Does Syntactic Knowledge Transfer Cross-Lingually in Multilingual Neural Language Models?
Prajit Dhar, Arianna Bisazza and Wessel Kraaij


Recent work has shown that multilingual neural models can be successfully trained for tasks such as language modeling (Ostling and Tiedemann, 2017) and translation (Johnson et al. 2017), suggesting that these models learn to share useful knowledge cross-lingually through their learned representations. However, a thorough analysis of such models is still lacking.

We provide an initial analysis of the possible transfer of syntactic knowledge across languages in a bilingual model of next word prediction. Taking psycholinguistic studies (Jarvis and Pavlenko, 2008 and Kootstra et al., 2012) as an inspiration, we evaluate various language models on a recently introduced long-range agreement benchmark (Gulordava et al. 2018). Specifically, we investigate whether training the model on a large corpus of a helper language yields an increased agreement accuracy in the target language, which would be evidence for syntactic transfer. French is taken as the helper language and Italian or Russian as the target languages.
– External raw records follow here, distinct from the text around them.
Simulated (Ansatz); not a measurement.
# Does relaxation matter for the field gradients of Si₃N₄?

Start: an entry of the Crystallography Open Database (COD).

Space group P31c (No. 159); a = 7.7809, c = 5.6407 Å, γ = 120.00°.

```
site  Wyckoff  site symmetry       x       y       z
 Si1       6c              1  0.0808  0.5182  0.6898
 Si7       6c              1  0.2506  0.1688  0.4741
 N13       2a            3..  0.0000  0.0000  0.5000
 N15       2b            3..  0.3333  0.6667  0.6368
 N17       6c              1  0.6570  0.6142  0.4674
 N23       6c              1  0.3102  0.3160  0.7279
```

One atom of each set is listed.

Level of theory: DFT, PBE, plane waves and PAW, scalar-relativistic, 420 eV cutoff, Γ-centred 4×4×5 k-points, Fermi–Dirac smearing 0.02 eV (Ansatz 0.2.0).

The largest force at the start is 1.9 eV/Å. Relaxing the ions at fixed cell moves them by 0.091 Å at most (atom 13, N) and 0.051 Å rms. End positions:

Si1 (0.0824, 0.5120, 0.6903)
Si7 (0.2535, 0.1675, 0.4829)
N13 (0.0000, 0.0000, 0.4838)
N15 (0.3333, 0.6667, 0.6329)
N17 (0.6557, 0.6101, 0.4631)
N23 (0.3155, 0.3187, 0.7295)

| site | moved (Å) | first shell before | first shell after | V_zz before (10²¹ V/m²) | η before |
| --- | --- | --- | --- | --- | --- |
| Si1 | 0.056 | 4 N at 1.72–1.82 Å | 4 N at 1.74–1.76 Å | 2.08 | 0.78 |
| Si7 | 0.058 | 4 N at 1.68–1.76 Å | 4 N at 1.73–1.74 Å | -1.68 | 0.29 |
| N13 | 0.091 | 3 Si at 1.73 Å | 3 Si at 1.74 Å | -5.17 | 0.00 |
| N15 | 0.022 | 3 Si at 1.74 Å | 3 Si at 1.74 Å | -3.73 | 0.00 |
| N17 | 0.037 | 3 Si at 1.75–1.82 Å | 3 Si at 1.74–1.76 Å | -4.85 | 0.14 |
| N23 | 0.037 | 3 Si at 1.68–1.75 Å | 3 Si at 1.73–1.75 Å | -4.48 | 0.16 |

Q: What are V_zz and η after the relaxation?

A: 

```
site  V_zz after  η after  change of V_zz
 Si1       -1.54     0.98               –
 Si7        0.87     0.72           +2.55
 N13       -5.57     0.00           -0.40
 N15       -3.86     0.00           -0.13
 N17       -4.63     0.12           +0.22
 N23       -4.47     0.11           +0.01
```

For both target languages, the bilingual models yield small gains with respect to the monolingual target models for naturally occurring sentences, and slightly decrease in accuracy for nonce sentences, suggesting that language relatedness does not matter. Contrary to our expectations, we also observed that words in the helper language are often assigned a considerable probability mass even in target language-only contexts.

This is an extension of our previous work (Dhar and Bisazza 2018) including the new Russian model results and an analysis of the probability distribution by language.